50:50 collateral rule to be more strictly enforced from now onwards?

Hi @SachinSingh,

Regulations mandate that 50% of the margin can come from collateral margin and the remaining 50% has to be in cash. If cash margin is not available, it can be funded by the broker’s funds. At Zerodha, if you don’t have the 50% cash requirement, we fund the same and charge a nominal interest of 0.05% per day.

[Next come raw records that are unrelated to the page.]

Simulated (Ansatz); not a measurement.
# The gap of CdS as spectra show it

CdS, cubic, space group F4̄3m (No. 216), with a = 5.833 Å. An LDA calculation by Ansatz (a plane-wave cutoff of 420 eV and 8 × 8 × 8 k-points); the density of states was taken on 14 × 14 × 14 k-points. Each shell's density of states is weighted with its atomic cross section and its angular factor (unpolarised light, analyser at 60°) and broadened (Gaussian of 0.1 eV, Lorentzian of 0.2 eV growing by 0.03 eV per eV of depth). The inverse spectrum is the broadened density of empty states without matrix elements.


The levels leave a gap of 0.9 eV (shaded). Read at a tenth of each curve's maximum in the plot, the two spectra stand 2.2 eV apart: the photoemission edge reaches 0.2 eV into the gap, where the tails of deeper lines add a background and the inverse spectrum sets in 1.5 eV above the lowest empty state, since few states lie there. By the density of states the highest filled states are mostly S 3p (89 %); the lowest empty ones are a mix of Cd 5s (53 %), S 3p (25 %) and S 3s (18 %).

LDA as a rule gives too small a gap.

What has changed recently with this SEBI circular(Annexure 3 Page 16) is that brokers are required to allocate cash and collateral margins on a client-by-client basis instead of at the broker level.
For example, if client A has Rs 200 collateral and client B, C, and D have Rs 100 cash each. The broker now has Rs 200 collateral margin and Rs 300 cash margin.
Client A, B, C, D all take FO positions requiring margins of Rs. 100 each. The exchange will block 50% of this from the collateral margin and 50% from the cash margin. So Rs 200 collateral and Rs 200 cash.
From December 1st, it will be on a client level, so for B, C and D, exchange will block their respective cash margins of Rs 100 each. For A, Rs 50 collateral margin will be blocked and Rs 50 will be additionally blocked from the broker’s funds maintained at the exchange.

TLDR; At Zerodha, there won’t be any change to our clients due to this regulation as it is a back-office allocation change of funds.